(Video: Fox News)
Mike Rowe, host of Fox Business’ “How America Works” and former host of Discovery’s “Dirty Jobs,” had some strong words for the inflation that is currently plaguing the American economy.
Speaking on Fox News on Monday, Rowe spoke about the “transitory” inflation that is currently affecting millions of working Americans. Rowe warned that the media, taking their cue from the administration of President Joe Biden, is attempting to whitewash to Americans both the impact and duration of inflation.
Still worse, Rowe said that the media is trying to “gaslight” Americans into believing that what is happening isn’t reality, such as rising prices at the gas pumps.
“We’re in a world where people are doing things that we can see, but we’re being told that that’s not happening … And when you start to stack those things up, it’s enough to make you look over your shoulder and think, you know, am I being punked, right?” he said on “Fox News Primetime.”

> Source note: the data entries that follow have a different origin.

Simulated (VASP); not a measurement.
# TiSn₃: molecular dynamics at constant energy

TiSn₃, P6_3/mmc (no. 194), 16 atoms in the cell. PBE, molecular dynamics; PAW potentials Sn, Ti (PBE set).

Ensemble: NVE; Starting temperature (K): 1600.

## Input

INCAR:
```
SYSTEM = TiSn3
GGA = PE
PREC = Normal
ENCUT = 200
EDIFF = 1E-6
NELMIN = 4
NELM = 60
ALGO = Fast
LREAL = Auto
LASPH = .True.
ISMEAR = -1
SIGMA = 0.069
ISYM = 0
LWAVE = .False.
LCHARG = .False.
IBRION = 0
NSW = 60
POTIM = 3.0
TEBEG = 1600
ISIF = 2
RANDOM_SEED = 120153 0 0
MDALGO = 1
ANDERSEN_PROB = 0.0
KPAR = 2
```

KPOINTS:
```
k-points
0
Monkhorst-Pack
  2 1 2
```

Rowe went on to speak about a “skills gap” he perceived in America, where managers are having difficulty finding candidates possessing skill sets needed for non-entry positions. According to ManpowerGroup’s studies, America is currently experiencing a “talent shortage” that is the highest it’s been in 10 years, which Rowe addressed during the segment:
“We talk [on the Fox Business show] about the skills gap. You talk about $1.7 trillion in student loans and we talk about 10.4 million open positions right now. And every day somebody goes to my little Facebook page and says, ‘Mike, no, no. The skills gap is a myth. It’s not real’ … 10.4 million? It’s real. There are millions of people who are either lacking the skills or the will to take advantage of the opportunities that are on the table. And that’s why I’m narrating ‘How America Works’ tonight on Fox Business … at 8:00 p.m. My shows feature real people doing real jobs that are really in demand who have prospered as a result of learning a skill. It’s really simple. We don’t do second takes. We give an honest look like a fly on the wall of what work looks like, and it’ll make you feel better whether you want to get your hands dirty or not.”
All of this ties into a difficult economic picture for both workers and employers, where lack of suitable talent translates into struggling businesses that sell fewer goods and therefore employ fewer people, which also fuels price inflation to cover the lack of mass sales.
The “transitory inflation” is a sore subject, dividing many in the media itself as the White House tries to do damage control, with press secretary Jen Psaki trying to convince CNN’s Jake Tapper that inflation is actually a “good thing.” The New York Times then tried to take up this line, but was largely panned on Twitter:
“Here’s why something bad is actually good because we’re a bought and sold rag.”
— WiZecraX (@wizecrax) September 8, 2021
When CNN tried to do a more honest take on the financial struggles of a family in Texas regarding the cost of buying food and how inflation has made their lives more difficult, other left-wing media elites furiously tore into CNN (not noted for its conservative, supply-side economics.) Given that many on the left portray themselves as champions of the poor, and favor regulation of the economy, the notion that a liberal Democratic president is presiding over something that harms the poor the most (the rich can likely far better absorb higher prices and find a way to make do) has caused considerable dissension in the ranks.
Regardless of any attempts at gaslighting or whitewashing, it will be impossible to conceal the effects of inflation from the Americans who don’t live in a bubble and actually have to pay for their goods and bills themselves, with their own money.